How do i determine the minimum processor, gfx, etc my emu needs???
Re: What machine my emu needs...
by on (#133842)
All of them, pick a lowest common denominator of the features. If your code is fast, then any should work as long as it's compiled. If not so much, then go with a dual core pentium or equiv. GPU? Probably anything with 2D accel can be just XP-like hardware or above. As OpenGL/DX will be provided with the API version, in which case you need to look at the functions you use, and see when they got added in to the API basically. And sound, eh, I wouldn't even worry, if it plays audio, it'll find a way with any tech from this century.
Re: What machine my emu needs...
by on (#133879)
The only way to know, is to try it out. Generally most people don't have a wide array of machines to test on though. So that's where it helps to have feedback from users so you might determine a general guideline of requirements.
Re: What machine my emu needs...
by on (#133905)
The thing is that i tested in a basic Atom CPU, i don't know now the CPU model, but take into that this cpu doesn't support x64 and doesn't have multithreding.
Well after testing on it the emu sound is scratched.
Re: What machine my emu needs...
by on (#134026)
Try on a Pentium 3, I still have a machine somewhere with one :P
Re: What machine my emu needs...
by on (#134029)
Anes wrote:
The thing is that i tested in a basic Atom CPU, i don't know now the CPU model, but take into that this cpu doesn't support x64 and doesn't have multithreding.

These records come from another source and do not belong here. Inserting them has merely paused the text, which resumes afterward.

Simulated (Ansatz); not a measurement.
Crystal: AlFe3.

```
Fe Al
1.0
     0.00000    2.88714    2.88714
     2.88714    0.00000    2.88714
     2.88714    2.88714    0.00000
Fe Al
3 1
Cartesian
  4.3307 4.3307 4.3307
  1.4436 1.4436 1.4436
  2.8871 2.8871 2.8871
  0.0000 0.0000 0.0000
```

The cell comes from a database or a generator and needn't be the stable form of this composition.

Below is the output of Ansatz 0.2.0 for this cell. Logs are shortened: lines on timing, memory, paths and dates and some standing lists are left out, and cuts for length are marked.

As I understand it, even single-core Atom CPUs have Hyper-Threading Technology, Intel's brand of simultaneous multithreading. The Atom N450 in my laptop has one core, but this core has Hyper-Threading, which feeds two threads' instructions into one 2-op-wide execution pipeline. This way one thread's instructions can run while the other is waiting for a RAM cache miss, branch misprediction, etc. to resolve. Every P4 since Northwood and every Core since Nehalem (ca. 2009) also has Hyper-Threading.

Quote:
Well after testing on it the emu sound is scratched.

Open the task manager. Is it pegging the CPU?
Re: What machine my emu needs...
by on (#134032)
Now that i have fixed sound thanks to James it doesn't get scratched any more in this ATOM CPU, but when i move the mouse the performance decreces... i mean the emu mus have the entire focus on it.

tepples wrote:
Open the task manager. Is it pegging the CPU?


What is pegging??
Re: What machine my emu needs...
by on (#134033)
A CPU is "pegged" when one or more processes are using 100% of time on that CPU. (The term comes from an analogy to the peg stopping the needle on a speedometer or other gauge from moving past its minimum and maximum values.) A single core can be pegged as well, especially if an application is not multithreaded.
Re: What machine my emu needs...
by on (#134034)
It's an Intel ATOM N2600 dual core with hyper-threading;

No, it isn't pegging it uses around 20% of cpu time on this ATOM CPU.
Is that too much??
Re: What machine my emu needs...
by on (#134039)
Anes wrote:
tepples wrote:
Open the task manager. Is it pegging the CPU?


What is pegging??

You could look it up in Wikipedia. :twisted:
Re: What machine my emu needs...
by on (#134040)
Anes wrote:
It's an Intel ATOM N2600 dual core with hyper-threading;

No, it isn't pegging it uses around 20% of cpu time on this ATOM CPU.
Is that too much??


Honestly, it depends. What do you, as a developer, feel should be the lowest hardware you will support. Do you want yanese to run on things like low-power ARM devices or cheap x86 sytems that barely run more than a couple of GHz? Do you want to support CPUs from almost a decade ago, or just assume everyone purchased something better by now?

From one emulator developer to another, I'll tell you you're probably thinking too much about it. It is not as if you can't run yanese fullspeed on not-so-great hardware. If it were struggling on the N2600, then I would be concerned about hardware requirements and performance. But it runs just fine from your account. If someone can't run yanese on their hardware (x86 hardware that is, it is Windows only right?) they probably shouldn't expect much from their hardware to begin with.